By Gustavo Palencia and Lizbeth Diaz
TEGUCIGALPA (Reuters) – A toddler who made international headlines when he was found alone in Mexico after a harrowing attempt to reach the United States was reunited with his family in Honduras on Friday, his mother said.
The boy’s mother, Lorena Garcia, 23, said she hugged her two-year-old son Wilder tightly when she met him in the northern Honduran city of San Pedro Sula where he arrived by plane after spending nearly 20 days in the custody of Mexican authorities.
Wilder’s plight received international media attention after he was found alone in June near a cargo truck that carried dozens of migrants making their way through Veracruz state to the U.S. border with Mexico. Mexican security agents found Wilder half naked and surrounded by trash.
“I am happy to see Wilder again. I have suffered a lot with what happened,” Garcia told Reuters by phone after traveling six hours from her village to meet her son. “I am not putting him at risk anymore.”
Mexico’s National Migration Institute confirmed in a statement the boy was transferred to the care of Honduran officials on Friday with the intention of bringing him to his family.
The agency shared photos of the child, who appeared healthy, being carried by a Mexican migration officer along with a group of other children who were also on their way to be reunited with their families.
“We have a chicken soup for him for dinner, he loves that soup,” Garcia said. Ten other relatives, from grandparents to uncles, were gathered at the family’s house awaiting Wilder’s homecoming.
Garcia had said Wilder and his father had left the family’s home in Copan near the border with Guatemala in a bid to reach the United States and secure work. The father and son were traveling with a human smuggler- or coyote- before Wilder was found alone by Mexican authorities, Garcia said.
Wilder’s father is being held at an immigration center, she told Reuters.
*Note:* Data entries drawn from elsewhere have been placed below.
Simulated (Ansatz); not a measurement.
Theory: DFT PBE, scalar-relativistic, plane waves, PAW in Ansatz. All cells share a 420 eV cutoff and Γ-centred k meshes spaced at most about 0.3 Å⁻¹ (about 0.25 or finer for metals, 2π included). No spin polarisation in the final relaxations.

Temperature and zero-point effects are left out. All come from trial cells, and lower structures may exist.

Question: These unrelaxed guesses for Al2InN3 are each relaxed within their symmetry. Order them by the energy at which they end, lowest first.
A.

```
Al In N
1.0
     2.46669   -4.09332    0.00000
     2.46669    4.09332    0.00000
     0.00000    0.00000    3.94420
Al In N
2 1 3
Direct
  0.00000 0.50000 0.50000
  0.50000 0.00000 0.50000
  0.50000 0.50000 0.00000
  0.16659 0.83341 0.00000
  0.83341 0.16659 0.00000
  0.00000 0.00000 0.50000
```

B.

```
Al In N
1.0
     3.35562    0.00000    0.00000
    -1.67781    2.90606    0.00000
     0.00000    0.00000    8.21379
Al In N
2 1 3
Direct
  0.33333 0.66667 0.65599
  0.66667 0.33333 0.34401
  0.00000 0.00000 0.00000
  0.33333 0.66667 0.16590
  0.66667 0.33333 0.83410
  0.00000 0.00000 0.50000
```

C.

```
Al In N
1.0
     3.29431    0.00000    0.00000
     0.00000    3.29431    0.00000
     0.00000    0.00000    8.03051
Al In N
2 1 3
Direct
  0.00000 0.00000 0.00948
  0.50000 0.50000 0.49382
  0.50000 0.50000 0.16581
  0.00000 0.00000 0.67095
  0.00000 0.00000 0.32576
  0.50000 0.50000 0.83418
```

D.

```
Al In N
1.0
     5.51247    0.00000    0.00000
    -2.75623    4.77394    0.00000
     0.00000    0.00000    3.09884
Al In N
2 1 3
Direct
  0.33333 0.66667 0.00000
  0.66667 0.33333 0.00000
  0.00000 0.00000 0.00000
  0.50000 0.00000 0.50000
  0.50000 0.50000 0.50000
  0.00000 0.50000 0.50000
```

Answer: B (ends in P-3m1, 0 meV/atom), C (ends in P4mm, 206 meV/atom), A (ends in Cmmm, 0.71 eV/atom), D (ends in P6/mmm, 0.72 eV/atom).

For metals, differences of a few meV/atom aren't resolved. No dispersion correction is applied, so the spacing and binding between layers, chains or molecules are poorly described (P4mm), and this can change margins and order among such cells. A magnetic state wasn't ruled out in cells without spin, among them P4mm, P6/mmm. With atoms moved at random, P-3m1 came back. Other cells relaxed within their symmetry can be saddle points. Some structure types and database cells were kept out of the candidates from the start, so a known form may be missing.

There has been an increase this year in unaccompanied children, mainly from Central America, arriving at the U.S.-Mexico border, even as the administration of President Joe Biden warns migrants not to come.
Migrants who cross Mexico to reach the United States, many of whom are fleeing violence and poverty in their home countries, often face a perilous journey with the risk of kidnappings, killings and other violent crime.